What do I do now?

iVillage Member
Registered: 08-14-2006
What do I do now?
4
Sat, 08-26-2006 - 7:36am

So I went on a date with a guy I met a few weeks ago. It went really well, we seem to share the same views on things, he's nice, smart and exactly my type. I may have been cold - I tend to avoid physical contact until I'm fairly sure that things are going somewhere, otherwise I'd get too emotionally involved. Thing is, he doesn't know my city (country) at all, and got me to plan the first date. There might also be a few cultural issues going on. I really love his country, went there, and have been learning the language for some time. He seemed to appreciate that and talked about his hometown a lot, which was fascinating.

He texted me later that night and we've been e-mailing and texting each other back and forth since then. But he never seems to actually take the initiative of asking me out somewhere. I'm not worrying about this - I've always been single (I have ridiculously high standards and am fine with them) and really don't mind that, but if he did start to like me I wouldn't want to mess it up. I'm very independant and don't mind taking initiatives, I just am unexperienced and have no idea what the right move would be. (By the way, neither of us is a phone person.)




Edited 8/26/2006 7:47 am ET by gaby362
iVillage Member
Registered: 04-14-2003
In reply to: gaby362
Sat, 08-26-2006 - 7:43am

What you have here is a guy who doesn't like to take the initiative. You don't need to know a city to plan a date. Everyone has a guidebook they can read, all he'd have to do is open it up, find something to do and suggest it.
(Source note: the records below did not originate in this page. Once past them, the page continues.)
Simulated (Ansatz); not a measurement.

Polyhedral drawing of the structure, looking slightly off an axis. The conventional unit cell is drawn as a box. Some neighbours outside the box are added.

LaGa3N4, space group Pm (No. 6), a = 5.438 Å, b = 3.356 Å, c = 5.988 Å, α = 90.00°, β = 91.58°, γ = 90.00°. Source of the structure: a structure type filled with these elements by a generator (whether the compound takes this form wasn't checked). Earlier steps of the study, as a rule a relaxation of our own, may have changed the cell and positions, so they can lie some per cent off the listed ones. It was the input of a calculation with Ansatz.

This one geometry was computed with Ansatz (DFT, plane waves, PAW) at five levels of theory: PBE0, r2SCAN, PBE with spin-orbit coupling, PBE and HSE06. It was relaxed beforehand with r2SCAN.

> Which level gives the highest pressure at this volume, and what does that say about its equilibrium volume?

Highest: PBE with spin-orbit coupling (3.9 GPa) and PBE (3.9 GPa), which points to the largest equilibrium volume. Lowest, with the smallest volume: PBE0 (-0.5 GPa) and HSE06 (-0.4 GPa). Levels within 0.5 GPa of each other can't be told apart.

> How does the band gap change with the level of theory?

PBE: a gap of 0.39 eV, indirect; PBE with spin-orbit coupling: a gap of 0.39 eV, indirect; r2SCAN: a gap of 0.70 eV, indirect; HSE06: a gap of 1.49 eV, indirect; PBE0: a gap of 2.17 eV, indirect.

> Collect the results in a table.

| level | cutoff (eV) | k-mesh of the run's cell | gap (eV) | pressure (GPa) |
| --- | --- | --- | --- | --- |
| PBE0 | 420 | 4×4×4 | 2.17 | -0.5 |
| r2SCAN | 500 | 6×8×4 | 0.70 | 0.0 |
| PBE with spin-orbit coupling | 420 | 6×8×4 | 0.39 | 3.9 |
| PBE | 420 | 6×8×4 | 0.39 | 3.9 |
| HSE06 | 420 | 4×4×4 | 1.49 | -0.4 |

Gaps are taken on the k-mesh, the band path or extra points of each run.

This man may enjoy email and texting more than getting together face to face. Perhaps you ought to cool the computer messaging a bit.

Avatar for northwestwanderer
iVillage Member
Registered: 03-26-2003
In reply to: gaby362
Sat, 08-26-2006 - 1:19pm

I would be turned off by his lack of initiative, personally. What I would probaby do is email him something like, "call me when you would like to get together again" and then not really respond unless he proposes another get-together. Even a non-phone person can make ONE phone call to plan a date, for crying out loud ;-).

Sheri

iVillage Member
Registered: 08-14-2006
In reply to: gaby362
Sun, 08-27-2006 - 10:05am
Well, we email each other every day so I was thinking of casually adding 'By the way, just call me when you'd like to get together again' (not in English), but I'm afraid that it might sound a bit desperate after only three days. ;-) So how long do you think I should wait ? And anyway, why would he bother to text and e-mail me daily asking how I am, etc (not exactly for conversation's sake, and I never initiated contact) if he just wanted to move on? Yesterday I told him that I was going to some kind of fair in my hometown, and I'm almost sure that I saw his car there (his plate has one very special characteristic), which was weird. I have this feeling that he's waiting for me to make a move, and since I've been cold during the first date I'm wondering if maybe it's worrying him. I now realize that at one point he may have wanted to kiss me, but I was so nervous that I freaked out and I didn't see it at the time...


Edited 8/27/2006 10:07 am ET by gaby362
Avatar for northwestwanderer
iVillage Member
Registered: 03-26-2003
In reply to: gaby362
Sun, 08-27-2006 - 11:37am

Some people are content to be email and phone buddies. If that's not what you want, then take a bit of initiative, especially if you feel that he might not know you're interested in seeing him again (although for me, if a guy is that timid and won't take a chance on asking me out again, that's a turn off).

As for when, I'd do it when you can't stand him not asking you out ;-), whether that's today, or a week from today.